1 Boudicca was catastrophically defeated

In a devastating battle succumbing to Roman rule in Britain, Boudicca’s army was comprehensively defeated, with 80,000 killed, according to Roman historian Tacitus.

2 She destroyed London

In the build-up to the battle, Londinium was burnt to the ground and all remaining inhabitants were killed.

3 She destroyed Essex

Well, the town of Colchester – then the capital of Roman Britain.

4 She destroyed the commuter belt

Her warriors destroyed St Albans, of Hertfordshire – then known as Verulamium.

5 She was complacent about winning

So sure were the Britons that they’d win, their families – including women and children – were stationed in a crescent of wagons around the battle field to witness the expected overwhelming victory. They were massacred.

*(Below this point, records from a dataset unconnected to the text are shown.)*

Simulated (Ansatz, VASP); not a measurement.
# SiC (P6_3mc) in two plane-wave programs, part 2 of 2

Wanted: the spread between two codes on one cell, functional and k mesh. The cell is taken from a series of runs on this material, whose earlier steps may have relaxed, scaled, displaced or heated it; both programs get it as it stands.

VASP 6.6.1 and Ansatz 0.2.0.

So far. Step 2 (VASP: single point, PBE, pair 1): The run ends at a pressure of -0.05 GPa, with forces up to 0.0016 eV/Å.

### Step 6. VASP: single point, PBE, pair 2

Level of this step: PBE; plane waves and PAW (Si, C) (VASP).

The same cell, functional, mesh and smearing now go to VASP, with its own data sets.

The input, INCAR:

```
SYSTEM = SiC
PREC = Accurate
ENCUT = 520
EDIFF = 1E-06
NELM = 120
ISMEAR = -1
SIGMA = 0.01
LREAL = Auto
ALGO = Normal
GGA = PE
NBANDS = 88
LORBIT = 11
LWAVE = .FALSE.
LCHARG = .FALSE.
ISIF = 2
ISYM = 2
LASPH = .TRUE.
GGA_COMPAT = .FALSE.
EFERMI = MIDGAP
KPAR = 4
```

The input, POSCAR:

6 Her army was ill-equipped

Despite heavily outnumbering the Romans, Boudicca’s rebels weren’t equipped properly to do battle.

7 She took her own life

Boudicca poisoned herself after the defeat, according to Tacitus.

8 Europe ran Britain for 400 years afterwards

Boudicca’s defeat led to Roman rule for almost four centuries.

9 Actually this is a very good analogy for Brexit

Underprepared, complacent, over-confident, and entirely self-destructive? Well done, Nick Timothy.